Gavin · August 27, 2020, 3:15am

Dear all, may I know why we use torch.randn to initialize the parameter here instead of using torch.normal as in Softmax Regression implementation? Are there any advantages? Or actually there are no big differences, we can use both of them? Thanks.

W1 = nn.Parameter(torch.randn(
num_inputs, num_hiddens, requires_grad=True) * 0.01)

StevenJokes · August 27, 2020, 4:00am

@Gavin
For a standard normal distribution (i.e. mean=0 and variance=1 ), you can use torch.randn
For your case of custom mean and std , you can use torch.normal

Abinash_Sahu · September 4, 2020, 1:44am

Hello. Can you please advise why 0.01 is being multiplied after generating the random numbers?
W1 = nn.Parameter(torch.randn(
num_inputs, num_hiddens, requires_grad=True) * 0.01)
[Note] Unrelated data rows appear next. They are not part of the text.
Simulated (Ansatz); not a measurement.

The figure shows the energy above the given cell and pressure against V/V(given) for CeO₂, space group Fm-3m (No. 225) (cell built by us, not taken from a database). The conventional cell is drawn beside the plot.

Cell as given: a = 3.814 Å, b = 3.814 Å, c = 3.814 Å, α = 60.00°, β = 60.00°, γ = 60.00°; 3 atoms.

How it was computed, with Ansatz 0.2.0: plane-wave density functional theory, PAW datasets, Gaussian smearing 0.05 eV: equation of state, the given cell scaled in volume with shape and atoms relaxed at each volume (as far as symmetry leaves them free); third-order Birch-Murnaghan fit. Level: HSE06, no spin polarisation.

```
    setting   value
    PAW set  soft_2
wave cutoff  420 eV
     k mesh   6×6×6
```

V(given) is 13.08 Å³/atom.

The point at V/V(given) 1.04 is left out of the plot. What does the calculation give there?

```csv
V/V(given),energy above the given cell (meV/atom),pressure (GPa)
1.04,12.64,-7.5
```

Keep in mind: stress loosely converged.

StevenJokes · September 4, 2020, 3:35am

let stddev = 0.1
@Abinash_Sahu

Luis_Ramirez · October 4, 2020, 10:35am

Hi, I have a question on the last question. Which would be a smart way to search over hyperparameters. Is it possible to apply GridSearch, or RandomGridSearch for hiperparameters “like” scikit learn -algorithms???
If not, then how to iterate through a set of hyperparameters?

Thanks in advance for awnssers

machine_machine · October 4, 2020, 2:51pm

Hi

How can i download book in html as like from website?
It is more interative than learning pdf book?
does d2l.ai book consists all course codes in pytorch?
Thanks, i am starting it